(693c) Carbon Dioxide Capture Using Elastic Layered Metal-Organic Frameworks: Experimental and Computational Evaluation

Elastic layered metal-organic framework (ELM) adsorbents are a group of latent porous crystalline materials that undergo abrupt reversible transitions from a nonporous collapsed structure to an expanded porous structure through cooperative adsorption of guest molecules between layer planes.  These materials have attracted interest due to their unique gating adsorption and high selectivity for simple gas molecules like CO₂ and show promise as a new generation of gas separators.

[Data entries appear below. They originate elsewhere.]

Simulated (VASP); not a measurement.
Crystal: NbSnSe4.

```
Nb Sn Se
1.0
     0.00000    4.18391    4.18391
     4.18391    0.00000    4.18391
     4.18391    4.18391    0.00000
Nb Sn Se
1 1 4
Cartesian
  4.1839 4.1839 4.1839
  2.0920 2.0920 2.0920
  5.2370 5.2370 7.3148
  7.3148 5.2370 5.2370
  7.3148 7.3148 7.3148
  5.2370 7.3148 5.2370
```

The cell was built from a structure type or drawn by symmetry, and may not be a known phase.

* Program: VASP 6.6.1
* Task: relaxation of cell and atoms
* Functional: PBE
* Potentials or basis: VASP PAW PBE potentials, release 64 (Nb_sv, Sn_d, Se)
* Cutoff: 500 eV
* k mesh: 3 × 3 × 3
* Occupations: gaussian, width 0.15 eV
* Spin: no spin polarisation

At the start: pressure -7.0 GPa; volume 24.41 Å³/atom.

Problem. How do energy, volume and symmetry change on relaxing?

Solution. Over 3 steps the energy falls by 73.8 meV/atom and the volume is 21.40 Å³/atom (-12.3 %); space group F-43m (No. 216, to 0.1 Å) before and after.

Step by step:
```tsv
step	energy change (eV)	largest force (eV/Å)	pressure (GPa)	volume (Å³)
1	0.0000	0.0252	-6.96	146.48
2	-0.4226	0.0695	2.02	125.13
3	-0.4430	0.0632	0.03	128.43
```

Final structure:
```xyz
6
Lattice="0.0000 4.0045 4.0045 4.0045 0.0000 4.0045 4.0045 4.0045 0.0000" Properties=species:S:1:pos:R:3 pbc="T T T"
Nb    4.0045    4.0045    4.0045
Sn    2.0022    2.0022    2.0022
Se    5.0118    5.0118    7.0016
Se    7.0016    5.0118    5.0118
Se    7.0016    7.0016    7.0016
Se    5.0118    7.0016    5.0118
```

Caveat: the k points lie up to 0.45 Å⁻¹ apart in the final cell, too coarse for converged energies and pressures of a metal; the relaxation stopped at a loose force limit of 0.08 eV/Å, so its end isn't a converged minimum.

We evaluate the suitability of ELM-11 [Cu(BF4)2(bpy)2] and ELM-12 [Cu(OTf)2(bpy)2] for use as gas separators in various CO₂ capture scenarios. Grand Canonical Monte Carlo (GCMC) simulation was used to calculate framework adsorption capacity and selectivity for CO₂ from flue gas and syngas mixtures. We also present density functional theory (DFT) calculation on the interactions of different adsorbate molecules with the framework including trace gas contaminants SOx, NOx, and carbon monoxide. The effects of water vapor adsorption on the stability and cycling of ELM-11 and ELM-12 frameworks are noted and reported. Differences in adsorption characteristics between ELM-11 and ELM-12 and the possibilities for improving framework performance will also be discussed.